Rice is the staple food for more than three billion people, about half the world's population.
The three-day meeting in Vietnam comes after a report said Asian countries need to sharply increase and better manage rice stocks to improve food security in the region, where 65 percent of the world's hungry live.
"As Asia's population continues to grow and to urbanise at unprecedented rates, food insecurity in the region could worsen unless action is taken now," said a September report by the US-based Asia Society and the International Rice Research Institute (IRRI) in Manila, a co-organiser of the Hanoi conference.
"Declining trends in agricultural research and rural investment may lead to long-term food supply shortages and increased vulnerability to the famines that used to plague the region," the report said.
Rice-producing areas are home to nearly 560 million extremely poor people who live on less than 1.25 dollars per day. This is more than for any other crop, the report said, adding that about 90 percent of rice is grown in Asia, on more than 200 million rice farms.
"Rice is the staple food for most of the poor in Asia, where poverty remains staggering, particularly in South Asia," it said.
Vietnam is the world's second-biggest exporter of rice, behind Thailand.
IRRI estimated that annual investment of 120 million dollars in Asia between 2010 and 2030 could increase rice productivity by 8.5 percent.
This could lower the region's poverty rate by 15 percent, it said.
Among the topics to be discussed at the Hanoi meeting is the impact of climate change.
Researchers from the United States, the Philippines and the United Nations food agency said in August that even modest rises in global temperatures will drive down rice production in Asia, leading more people to slip into poverty and hunger.
"If we cannot change our rice production methods or develop new rice strains that can withstand higher temperatures, there will be a loss in rice production over the next few decades as days and nights get hotter," said Jarrod Welch, lead author of the study.

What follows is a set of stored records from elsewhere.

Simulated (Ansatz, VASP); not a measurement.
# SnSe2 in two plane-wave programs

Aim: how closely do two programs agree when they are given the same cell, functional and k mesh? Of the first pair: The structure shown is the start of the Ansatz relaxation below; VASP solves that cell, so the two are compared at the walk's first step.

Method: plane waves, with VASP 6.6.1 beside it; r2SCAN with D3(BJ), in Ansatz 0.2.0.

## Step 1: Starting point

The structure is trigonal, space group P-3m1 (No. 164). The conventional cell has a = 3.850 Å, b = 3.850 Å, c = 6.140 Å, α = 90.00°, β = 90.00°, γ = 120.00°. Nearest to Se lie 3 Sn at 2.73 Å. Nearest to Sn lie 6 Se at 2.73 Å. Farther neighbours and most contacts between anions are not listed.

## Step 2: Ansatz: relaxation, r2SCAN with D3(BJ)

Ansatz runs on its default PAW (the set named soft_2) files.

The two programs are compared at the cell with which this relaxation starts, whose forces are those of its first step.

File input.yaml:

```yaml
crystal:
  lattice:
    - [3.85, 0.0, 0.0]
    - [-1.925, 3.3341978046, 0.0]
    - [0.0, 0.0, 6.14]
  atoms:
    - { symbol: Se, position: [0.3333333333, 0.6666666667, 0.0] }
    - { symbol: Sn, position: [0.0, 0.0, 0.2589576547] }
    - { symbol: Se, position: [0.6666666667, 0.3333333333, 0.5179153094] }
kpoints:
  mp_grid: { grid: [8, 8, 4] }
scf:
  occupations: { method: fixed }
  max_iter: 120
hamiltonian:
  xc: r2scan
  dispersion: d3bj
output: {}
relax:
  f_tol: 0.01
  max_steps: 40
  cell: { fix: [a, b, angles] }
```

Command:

The Hanoi conference will also look at Africa's rice potential.
"Riots broke out in 2008 because of high rice prices and unavailability of rice on the market in major African capitals," a conference document said. "Relying on the world market to supply rice to African consumers is becoming a very risky, expensive and unsustainable strategy."
It said there is huge potential for growing rice in Africa, where consumption is growing by at least five percent annually.